“I never thought that these notes would be read by anyone else, and so I included everything that came into my head, however strange or unpleasant”
#92. Things without merit (page 159)
Source : The Pillow Book of Sei Shonagon, translated by Ivan Morris, published Penguin, 1971 (ISBN 0140442367)
Thoughts : A collection of thoughts, memories, impressions, snatches of poetry and gossip written privately by Sei Shonagon, a favoured lady-in-waiting to the Empress Sadako. Unlike a diary, there is no sense of chronology to the notes, which move between seasons and subjects at whim.
I started off enjoying her description of places and people, but the disjointed nature of the entries meant I could only read it in short bursts. As I kept reading, torn between continuing and stopping, I came to enjoy Sei as a person, her dalliances with men, her insecurities, and her overwhelming love and loyalty to the Emperor and Empress, despite her callous attitudes to commoners. She seemed to glory in her insular lifestyle, both physically behind screens and fans, and socially.
It was also an era and lifestyle when the greatest attention to detail led to enjoyment of what we would now consider simple pleasures : plants and flowers, scents, clothes, the weather, music and poetry. In fact, a major part of court life required a knowledge, memory and resourcefulness in applying appropriate lines of famous poems to each and every event or encounter. Sei’s favourable position and others’ high opinion of her had much to do with her abilities in this area.
There would be days of abstinence announced: inauspicious days when the entire Court had to stay indoors and abstain from eating, sexual intercourse and reading letters. The last of these three induced the most discomfort by far. If a young man spent the night with his favourite lady, he was expected to immediately send her a note or poem twisted around a flower laden branch upon arriving back at his house, as a symbol and reassurance of his continued interest.

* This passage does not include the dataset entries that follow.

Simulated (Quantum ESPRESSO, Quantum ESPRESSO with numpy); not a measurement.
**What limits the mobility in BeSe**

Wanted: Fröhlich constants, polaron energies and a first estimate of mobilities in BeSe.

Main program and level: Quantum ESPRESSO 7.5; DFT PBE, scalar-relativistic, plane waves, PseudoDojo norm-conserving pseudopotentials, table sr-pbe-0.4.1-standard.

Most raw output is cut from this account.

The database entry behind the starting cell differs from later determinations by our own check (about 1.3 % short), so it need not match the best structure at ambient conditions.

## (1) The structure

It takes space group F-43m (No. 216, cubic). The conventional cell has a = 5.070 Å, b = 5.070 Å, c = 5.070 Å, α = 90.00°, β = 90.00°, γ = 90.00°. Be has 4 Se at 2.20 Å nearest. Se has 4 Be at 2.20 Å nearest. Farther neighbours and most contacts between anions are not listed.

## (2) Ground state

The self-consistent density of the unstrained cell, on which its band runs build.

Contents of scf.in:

The Pillow Book was one of a few surviving examples of writing by court ladies (another being the Diary of Lady Murasaki, author of The Tale of Genji). Japanese women of this era were less influenced by Chinese language and words than men, and their writing featured more kana and ‘pure’ Japanese.
“A preacher ought to be good looking. For if we are properly to understand his worthy sentiments, we must keep our eyes on his as he speaks; should we look away, we may forget to listen. Accordingly, an ugly preacher may well be the source of sin” page 53
“I realize that it is very sinful of me, but I cannot help being pleased when someone I dislike has a bad experience” page 218
“One has gone to bed, and is about to doze off when a mosquito appears, announcing himself in a reedy voice. One can actually feel the wind made by his wings, and, slight though it is, one finds it hateful in the extreme” page 46
“When I woke up late at night, the moonlight was pouring in through the window and shining on the bedclothes of all the other people in the room. Its clear white brilliance moved me greatly. It is on such occasions that people write poetry” page 212-213
“When crossing a river in bright moonlight, I love to see the water scatter in showers of crystal under the oxen’s feet” page 200
Personal rating: 5/10
In the years 950-1000:
- Eric the Red discovers Greenland (which is mostly ice) and colonizes it from Iceland (which at the time was heavily forested), 981
- Hugh Capet elected King of France, founding Capetian Dynasty, 987
- Ethelred II pays off the Danes in England, 991
- Polynesians colonize New Zealand, c.1000
At this point we tick over to the next millenium. Only a thousand years to go, give or take. In between reading The Pillow Book entries, I continued creating my reading list of classics, having now reached the 1920s. A current total of 900 titles, of which I have reached #229, therefore 670 more to go. At the rate of one per week, that means another thirteen years at least. Jeepers!